Gaussian Models

Chapter 4 - Gaussian Models

Multivariate Normal (MVN) in $D$ -dimension:
$\mathcal{N}(\mathbf{x} | \boldsymbol{\mu}, \mathbf{\Sigma}) \triangleq \frac{1}{(2 \pi)^{D / 2}|\mathbf{\Sigma}|^{1 / 2}} \exp \left[-\frac{1}{2}(\mathbf{x}-\boldsymbol{\mu})^{T} \boldsymbol{\Sigma}^{-1}(\mathbf{x}-\boldsymbol{\mu})\right]$
We can estimate the parameters of the Gaussian using MLE:

$\begin{aligned} \hat{\boldsymbol{\mu}}_{m l e} &=\frac{1}{N} \sum_{i=1}^{N} \mathbf{x}_{i} \triangleq \overline{\mathbf{x}} \\ \hat{\mathbf{\Sigma}}_{m l e} &=\frac{1}{N} \sum_{i=1}^{N}\left(\mathbf{x}_{i}-\overline{\mathbf{x}}\right)\left(\mathbf{x}_{i}-\overline{\mathbf{x}}\right)^{T}=\frac{1}{N}\left(\sum_{i=1}^{N} \mathbf{x}_{i} \mathbf{x}_{i}^{T}\right)-\overline{\mathbf{x}} \overline{\mathbf{x}}^{T} \end{aligned}$

Given a specified mean and covariance, the multivariate Gaussian is the distribution with maximum entropy.

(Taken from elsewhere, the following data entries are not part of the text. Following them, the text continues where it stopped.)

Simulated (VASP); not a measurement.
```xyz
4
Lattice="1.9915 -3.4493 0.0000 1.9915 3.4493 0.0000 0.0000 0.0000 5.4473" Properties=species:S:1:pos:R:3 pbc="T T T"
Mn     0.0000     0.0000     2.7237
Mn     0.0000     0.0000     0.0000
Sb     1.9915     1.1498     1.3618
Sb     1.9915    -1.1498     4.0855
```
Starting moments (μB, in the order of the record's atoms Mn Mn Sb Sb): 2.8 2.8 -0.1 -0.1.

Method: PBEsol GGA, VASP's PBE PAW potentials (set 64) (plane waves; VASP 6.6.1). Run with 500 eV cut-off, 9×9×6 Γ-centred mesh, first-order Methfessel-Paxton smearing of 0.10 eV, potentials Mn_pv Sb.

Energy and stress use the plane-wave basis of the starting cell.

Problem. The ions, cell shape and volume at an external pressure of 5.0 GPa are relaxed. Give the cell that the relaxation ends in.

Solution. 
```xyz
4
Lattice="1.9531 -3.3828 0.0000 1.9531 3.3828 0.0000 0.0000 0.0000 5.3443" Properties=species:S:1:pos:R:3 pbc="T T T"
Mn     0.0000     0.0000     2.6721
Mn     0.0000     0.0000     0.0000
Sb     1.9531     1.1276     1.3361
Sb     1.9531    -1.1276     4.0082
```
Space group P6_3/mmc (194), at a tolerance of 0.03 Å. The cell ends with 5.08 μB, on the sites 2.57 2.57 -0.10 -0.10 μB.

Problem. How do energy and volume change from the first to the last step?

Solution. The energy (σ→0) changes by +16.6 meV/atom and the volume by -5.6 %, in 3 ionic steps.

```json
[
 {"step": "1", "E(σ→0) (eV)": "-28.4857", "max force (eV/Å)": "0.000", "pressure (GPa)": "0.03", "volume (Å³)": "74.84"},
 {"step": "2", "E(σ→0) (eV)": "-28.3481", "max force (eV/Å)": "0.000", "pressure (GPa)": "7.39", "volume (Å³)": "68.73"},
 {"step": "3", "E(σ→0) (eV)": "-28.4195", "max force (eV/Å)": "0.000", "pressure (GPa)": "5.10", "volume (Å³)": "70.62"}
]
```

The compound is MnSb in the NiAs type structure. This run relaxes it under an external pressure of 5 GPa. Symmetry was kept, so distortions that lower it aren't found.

Gaussian Discriminant Analysis

Imagine a generative classifier, where the features $\mathbf{x}$ are continuous and assumed to have class-conditional distributions that are MVN.
$p(\mathbf{x} | y=c, \boldsymbol{\theta})=\mathcal{N}\left(\mathbf{x} | \boldsymbol{\mu}_{c}, \boldsymbol{\Sigma}_{c}\right)$
Note that if $\boldsymbol{\Sigma}_{c}$ is diagonal, then this corresponds to the Naive Bayes classifier where the features are continuous.
For a generative classifier, we select the class that has maximum posterior prob, i.e., $p(y=c|\mathbf{x}, \pi, \theta_c)$ = class_prior x class-conditional_likelihood
( $\pi$ corresponds to the categorical distribution of $y$ - histogram of the data across the the different classes)
Written in log-space,
$\hat{c} = \hat{y}(\mathbf{x})=\underset{c}{\operatorname{argmax}}\left[\log p(y=c | \boldsymbol{\pi})+\log p\left(\mathbf{x} | \boldsymbol{\theta}_{c}\right)\right]$
If we have a uniform prior over the classes, we can ignore the 1st term. Hence,
$\hat{c} = \hat{y}(\mathbf{x})=\underset{c}{\operatorname{argmin}}\left(\mathbf{x}-\boldsymbol{\mu}_{c}\right)^{T} \boldsymbol{\Sigma}_{c}^{-1}\left(\mathbf{x}-\boldsymbol{\mu}_{c}\right)$
Essentially, each datapoint is assigned to the class, based on Mahalanobis distance with the class mean (distribution centroid). Refer definition of Mahalanobis distance - Wikipedia.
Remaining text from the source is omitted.